By Justin Kuepper..
A weekly technical summary of the major U.S. indexes.
The U.S. markets moved higher over the past week, as of Thursday’s close, led by small-cap stocks in the Russell 2000. While consumer spending rose and labor markets improved, the manufacturing and energy sectors continued to show weakness. Wage growth also varied considerably throughout the nation and consumer prices remained stubbornly flat. That said, some experts believe that a rate hike or two may be back on the table for 2016.
International markets also moved mostly higher over the past week, as of Thursday’s U.S. close. Japan’s Nikkei 225 rose 4.02%; Germany’s DAX 30 rose 2.51%; and, Britain’s FTSE 100 fell 0.37%. In Europe, a series of economic reports suggested that growth was continuing to slow ahead of the ECB’s rate decision next week. In Asia, China’s President Xi Jinping announced a series of economic measures that sounded a lot closer to Reagan than Mao.
The S&P 500 SPDR (ARCA: SPY) rose 2.39% over the past week, as of Thursday’s close. After breaking through its 50-day moving average at 193.78, the index reached its R1 resistance at 199.80. Traders should watch for a breakout toward its 200-day moving average at 201.01 or a move lower to its 50-day moving average. Looking at technical indicators, the RSI appears a bit lofty at 62.90, while the MACD remains in a bullish uptrend since its crossover back in mid-February.
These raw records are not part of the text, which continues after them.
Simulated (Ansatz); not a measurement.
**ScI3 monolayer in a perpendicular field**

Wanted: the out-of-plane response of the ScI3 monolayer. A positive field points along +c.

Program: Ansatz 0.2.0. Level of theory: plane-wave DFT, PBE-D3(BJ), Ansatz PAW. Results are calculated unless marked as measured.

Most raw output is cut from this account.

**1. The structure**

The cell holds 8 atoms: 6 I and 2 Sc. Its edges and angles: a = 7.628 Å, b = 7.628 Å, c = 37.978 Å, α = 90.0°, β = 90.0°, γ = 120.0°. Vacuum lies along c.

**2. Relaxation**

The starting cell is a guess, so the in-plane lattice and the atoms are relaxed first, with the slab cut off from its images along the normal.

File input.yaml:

The Dow Jones Industrial Average SPDR (ARCA: DIA) rose 1.85% over the past week, as of Thursday’s close. After breaking out from its 50-day moving average at 169.35, the index reached its 200-day moving average at 170.00. Traders should watch for a breakout to R2 resistance at 175.80 or a move lower to its 50-day moving average. Looking at technical indicators, the RSI appears a bit lofty at 61.60, while the MACD remains in a bullish uptrend.